Cummins was named chair of that committee and Beresford’s resolution would conflict with his committee fully exploring the possibilities.
“Excellent statements, well stated,” Beresford replied. “But bottom line, when you get involved in something you have a tendency to overrun what’s going on.”
The vote to approve the resolution failed 2-3, with Beresford and Councilman Bob Rush being the only council members voting in favor of it.
After the long, contentious discussion on fire services, Beresford was scheduled to speak again and give the council his position on potential pay raises for council members and the mayor, another controversial topic.
“This is going to be a fun evening, huh,” he joked.
Beresford said the annual salaries of $2,100 for sitting council members and $3,000 for current mayor Hobgood, are far too little.
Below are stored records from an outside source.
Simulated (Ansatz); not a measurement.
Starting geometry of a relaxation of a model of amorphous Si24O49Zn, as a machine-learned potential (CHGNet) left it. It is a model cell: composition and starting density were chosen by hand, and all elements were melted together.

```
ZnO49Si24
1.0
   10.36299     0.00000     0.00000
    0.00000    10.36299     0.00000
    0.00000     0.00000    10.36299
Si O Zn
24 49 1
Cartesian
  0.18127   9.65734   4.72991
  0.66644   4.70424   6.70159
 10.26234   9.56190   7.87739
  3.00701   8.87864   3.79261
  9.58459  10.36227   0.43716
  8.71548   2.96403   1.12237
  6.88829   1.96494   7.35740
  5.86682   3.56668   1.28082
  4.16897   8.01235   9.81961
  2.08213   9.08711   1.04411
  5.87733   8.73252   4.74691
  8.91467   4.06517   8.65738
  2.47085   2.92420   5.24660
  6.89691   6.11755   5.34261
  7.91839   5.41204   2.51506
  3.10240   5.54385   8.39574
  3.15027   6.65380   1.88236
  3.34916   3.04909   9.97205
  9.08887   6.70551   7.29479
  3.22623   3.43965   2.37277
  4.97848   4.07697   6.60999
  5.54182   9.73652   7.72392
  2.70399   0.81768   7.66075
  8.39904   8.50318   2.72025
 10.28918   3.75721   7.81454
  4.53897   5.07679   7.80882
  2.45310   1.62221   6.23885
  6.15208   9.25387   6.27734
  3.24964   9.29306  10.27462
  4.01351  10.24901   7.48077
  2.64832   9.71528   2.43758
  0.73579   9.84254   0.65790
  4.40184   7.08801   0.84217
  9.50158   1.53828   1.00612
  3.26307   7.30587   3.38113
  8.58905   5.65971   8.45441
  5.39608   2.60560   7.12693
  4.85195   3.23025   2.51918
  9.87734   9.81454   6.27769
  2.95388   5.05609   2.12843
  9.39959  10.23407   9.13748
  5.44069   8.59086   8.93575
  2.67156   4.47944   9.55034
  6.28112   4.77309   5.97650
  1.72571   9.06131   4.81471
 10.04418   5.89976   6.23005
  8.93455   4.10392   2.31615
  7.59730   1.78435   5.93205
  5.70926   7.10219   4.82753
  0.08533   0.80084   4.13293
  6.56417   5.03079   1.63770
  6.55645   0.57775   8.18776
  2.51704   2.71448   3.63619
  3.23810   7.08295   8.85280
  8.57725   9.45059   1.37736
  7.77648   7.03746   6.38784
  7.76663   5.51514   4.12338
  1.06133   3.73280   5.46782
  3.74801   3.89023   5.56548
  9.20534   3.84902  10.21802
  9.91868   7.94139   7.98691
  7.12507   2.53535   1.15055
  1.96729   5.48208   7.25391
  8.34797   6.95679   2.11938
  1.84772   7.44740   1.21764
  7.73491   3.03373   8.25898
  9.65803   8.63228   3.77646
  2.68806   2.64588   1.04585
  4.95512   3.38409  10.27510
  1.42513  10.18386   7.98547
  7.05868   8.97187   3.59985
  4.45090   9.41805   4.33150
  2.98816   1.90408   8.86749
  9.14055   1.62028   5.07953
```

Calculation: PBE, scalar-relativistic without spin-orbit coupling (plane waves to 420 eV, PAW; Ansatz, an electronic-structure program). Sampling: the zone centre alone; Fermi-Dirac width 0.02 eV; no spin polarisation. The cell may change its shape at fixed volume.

His plan called for a raise for future council members to $8,000 and $10,000 for future mayors.
Councilman Bill Bryan spoke up in support of the idea.
“It’s a bad thing that a city in Georgia, 41st in population, pays their elected officials almost just a volunteer salary,” Bryan said. “(This) is a gigantic sucker of time, and it doesn’t pay anything. I’m asking that we don’t make this a political issue, get out and stir up the troops to come talk and spew all the stuff about not raising and all that stuff; that’s a bunch of crap. People up here need to be paid some kind of decent, respectful compensation for what they’re doing.”
Cummins also said he supported the raises but said the timing was wrong since several current officials could benefit from the changes, if they’re re-elected. He said he planned to bring forward the motion himself in 2014, when no sitting council member or the mayor could benefit.
Beresford motioned for a vote to approve the potential raises, but a vote was not taken since the other council members had not received a copy of the proposal.